Flood of mega-newbuilds a real challenge for carrier fleet managers

   Release date: August 10, 2023      Hits: 3233    Comment: 0    
Note: Ocean carriers received another 200,000 teu of newbuild tonnage last month, following a record 300,000 teu delivered in

Ocean carriers received another 200,000 teu of newbuild tonnage last month, following a record 300,000 teu delivered in June, exerting pressure on fleet managers to find continuing employment for their existing vessels in the midst of a down cycle.

Moreover, the July arrivals included three 24,000 teu ULCVs, followed by two more 24,000 teu behemoths that have hit the water already this month.

The 24,000 teu vessels will all be deployed on the Asia-North Europe tradelane, displacing smaller vessels that will be cascaded into transpacific and secondary routes.

The latest ULCV to be delivered by Chinese shipyards is the 24,188 teu OOCL Felixstowe, which Alphaliner reports is the fourth in a series of 12 being constructed for Cosco Group subsidiary OOCL.

It will follow three earlier sister ships into the Ocean Alliance NEU3/LL3 service, which deploys a mixed Cosco and OOCL fleet of megamax ships and smaller vessels in the size range from 10,000 teu to 14,000 teu, reported Alphaliner.

Meanwhile, Hapag-Lloyd received the second of 12 LNG-powered 24,000 teu class UCLVs the German carrier ordered in 2020 and 2021.

The 23,664 teu Manila Express followed the Berlin Express into service and, according to Alphaliner data, sailed from Ningbo on 5 August to be phased into THE Alliance Asia-North Europe FE3 loop, replacing the 13,371 teu Rome Express.

“This service is in the process of being upgraded to an all-megamax operation, with ships of HMM, ONE and Hapag-Lloyd,” said the consultant. In fact, THE Alliance partner, Japanese carrier ONE welcomed the arrival of the 24,136 teu ONE Infinity and sister ship ONE Integrity last month.

However, the timing of the injection of capacity into the Asia-North Europe tradelane could not be worse.

A subdued peak season is already obliging carriers to blank sailings during a period when they should be running full ships, and the phasing-in of larger tonnage is only going to intensify the downward pressure on spot and contract rates as carriers endeavour to navigate the coming slack season quarters.

And, notwithstanding the flood of new arrivals this summer, the top-ranked carriers, with the exception of Maersk, all have huge orderbooks of ships still to be delivered.

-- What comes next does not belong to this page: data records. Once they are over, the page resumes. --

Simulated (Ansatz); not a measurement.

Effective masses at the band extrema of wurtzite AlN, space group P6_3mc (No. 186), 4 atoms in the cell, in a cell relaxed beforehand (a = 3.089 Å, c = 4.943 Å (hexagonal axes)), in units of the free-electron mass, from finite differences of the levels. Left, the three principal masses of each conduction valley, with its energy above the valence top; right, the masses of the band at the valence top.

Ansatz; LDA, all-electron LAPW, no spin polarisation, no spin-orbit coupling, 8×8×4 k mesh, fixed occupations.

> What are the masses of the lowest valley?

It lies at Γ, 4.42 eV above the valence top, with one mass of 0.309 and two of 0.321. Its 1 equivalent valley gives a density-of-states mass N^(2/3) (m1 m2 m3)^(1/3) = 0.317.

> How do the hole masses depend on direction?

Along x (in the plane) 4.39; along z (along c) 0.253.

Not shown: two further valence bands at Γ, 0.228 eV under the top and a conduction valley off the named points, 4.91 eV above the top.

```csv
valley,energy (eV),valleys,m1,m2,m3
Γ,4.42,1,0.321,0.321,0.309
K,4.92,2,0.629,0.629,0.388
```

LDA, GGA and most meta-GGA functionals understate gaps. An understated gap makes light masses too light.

According to Alphaliner data, the newbuild race is led by MSC’s massive orderbook of 1.5m teu, followed by CMA CGM with 1.2m teu and Cosco Group and Evergreen jockeying for third place with 900,000 teu and 840,000 teu, respectively.

So far, carriers have been able to juggle their assets and avoid laying-up tonnage by blanking and slow-steaming, but with some 2.4 million teu of newbuild tonnage still to be delivered in the next three quarters, fleet managers will not be able to find employment for all their incumbent ships in secondary trades.

Moreover, although carriers will be able to return some chartered-in tonnage to owners, until recently the lessors were demanding –  and obtaining – at least minimum two-year time charters on their ships. So carriers will be stuck with surplus redundant tonnage, and paying elevated daily hire rates, for some time to come.